July, 2010


29
Jul 10

Austen/Heyer

My friend Lisa sent me a link to this blog post on Georgette Heyer. The author, initialy finding it hard to get stuck in to Austen discovered Heyer. My personal experience was almost the polar opposite to this. The novel on our english syllabus for the year I was sitting the junior certificate (roughly equates to the O-Level or GSCE) happened to be Pride and Prejudice and I was hooked. My worn edition was/is the same Penguin Classics that Amanda Price reads over and over. The exam was in the summer of 1995 before the BBC’s enduring adaption which in retrospect was probably just as well. Otherwise discussions would have revolved around a wet shirted Colin Firth and not the novel. One of my friends was hooked on Heyer and always had one of the iconic covered novels with her and she’d alternate between Heyer and Austen. I tried and failed to read Sprig Muslin at the time, my mother being a huge fan, but I just couldn’t get very far.

To be fair I had the same trouble with the Chronicles of Narnia books. We had two that I’d inexplicably hide under chair cushions rather than read. Then a family friend visited with a copy of Prince Caspian and I couldn’t get enough of them. And have been known to stay up all night reading all 7 one after the other.

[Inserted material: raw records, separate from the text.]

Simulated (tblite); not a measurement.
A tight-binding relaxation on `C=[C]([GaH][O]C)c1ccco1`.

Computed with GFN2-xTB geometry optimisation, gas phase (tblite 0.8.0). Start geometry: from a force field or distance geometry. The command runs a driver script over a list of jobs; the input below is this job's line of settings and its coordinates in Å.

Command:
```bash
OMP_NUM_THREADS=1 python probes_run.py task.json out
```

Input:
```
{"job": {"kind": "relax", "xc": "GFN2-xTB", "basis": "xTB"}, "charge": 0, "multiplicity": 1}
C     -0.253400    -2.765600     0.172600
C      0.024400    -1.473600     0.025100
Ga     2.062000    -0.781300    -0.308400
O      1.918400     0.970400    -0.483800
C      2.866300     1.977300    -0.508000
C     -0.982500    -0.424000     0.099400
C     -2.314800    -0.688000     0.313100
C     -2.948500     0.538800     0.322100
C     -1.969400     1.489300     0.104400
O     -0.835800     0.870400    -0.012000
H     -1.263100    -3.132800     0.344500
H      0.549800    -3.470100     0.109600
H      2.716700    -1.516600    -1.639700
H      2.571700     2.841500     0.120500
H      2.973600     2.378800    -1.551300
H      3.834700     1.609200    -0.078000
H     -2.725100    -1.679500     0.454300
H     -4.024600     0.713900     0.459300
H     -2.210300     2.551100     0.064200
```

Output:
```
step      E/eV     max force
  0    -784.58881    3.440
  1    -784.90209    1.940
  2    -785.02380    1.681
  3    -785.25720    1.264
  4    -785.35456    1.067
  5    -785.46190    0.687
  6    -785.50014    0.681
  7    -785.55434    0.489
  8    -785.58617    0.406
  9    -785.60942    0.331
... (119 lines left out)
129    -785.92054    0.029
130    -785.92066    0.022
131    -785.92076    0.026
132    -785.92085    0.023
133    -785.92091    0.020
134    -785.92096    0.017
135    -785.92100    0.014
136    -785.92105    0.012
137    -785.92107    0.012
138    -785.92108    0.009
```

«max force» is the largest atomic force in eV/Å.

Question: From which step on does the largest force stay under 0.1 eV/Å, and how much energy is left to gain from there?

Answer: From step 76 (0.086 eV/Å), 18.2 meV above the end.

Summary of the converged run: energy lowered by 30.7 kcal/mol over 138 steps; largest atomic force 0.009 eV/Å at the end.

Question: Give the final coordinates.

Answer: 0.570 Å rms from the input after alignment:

However, back to Heyer. My block about reading them didn’t however stop me from buying up as many of them as I could at the annual Trinity secondhand book sale. These old editions are still at my parents. But they didn’t come with me to England when I moved 8 years ago.  Then, one day at the train station at Cambridge I’d realised I’d run out of Terry Pratchett to read, they didn’t have any more at WHSmiths that we didn’t have but they did have some Heyer. This set in motion a weekly Heyer purchase that lasted for about 5 weeks, or until I’d a copy of the novels they stocked. I was at this point hooked. I think I started with Cousin Kate, a rather gothic tale. The Toll Gate was another early read. I then started buying them in bulk from Amazon, about 5 at a time! At the same time I was under going fertility treatment and I was reading The Infamous army up to and on the day when I had the successful IUI that resulted in Amelia. I’m ashamed to say that I haven’t opened it since the 18th of July 2007. I may hold off until we have a second.

I haven’t yet read all of the Heyer Cannon but I’d say that i’ve read about 80-90% depending on whether you count the “contemporary” mysteries.

As for Jane Austen… I’ve read Emma and Sense and Sensibility but not Nothhanger Abbey nor Mansfield Park, I’m not even sure that I’ve copies of any of them here. Something that should be remedied.


29
Jul 10

Berry Good

Last week I discovered the Domestic Sluttery (what a fantastic name!) site and their recipe for Blueberry Boy Bait; I am still meaning to try the lebkuchen recipe. The blueberry laden treat went down a storm with Jon and seeing as it is me I’m going to make another batch, this time with a mix of blueberries and raspberrys. By rights I ought to try using some the semi-feral raspberries we have at the end of the garden. However, they have been somewhat neglected and need some TLC.

Verdict… NOM

ndcs

My variation on the Domestic Sluttery recipe is as follows

  • 200g Wholemeal Self raising flour
  • 50g Self raising flour
  • c. 175g raspberries – it was a punet of big juicy ones from Spar that were marked down by 50%
  • c 150g Blueberries

All the raspberries went into to the batter along with some of the blueberries – the remainder of which went on top.

To be honest I think you could successfully make this with nearly any mix of berries – for a nice winter berry treat and to some degree the more the merrier!

I used a swiss roll tin to bake in and at 180c in a fan assisted oven it was done in about 20 minutes – time for this and then test with a tooth pick in the centre  - comes out clean, it’s done. Then you just need to restrain yourself while it cools otherwise you may do your self some serious damage by way of molten raspberry ;-)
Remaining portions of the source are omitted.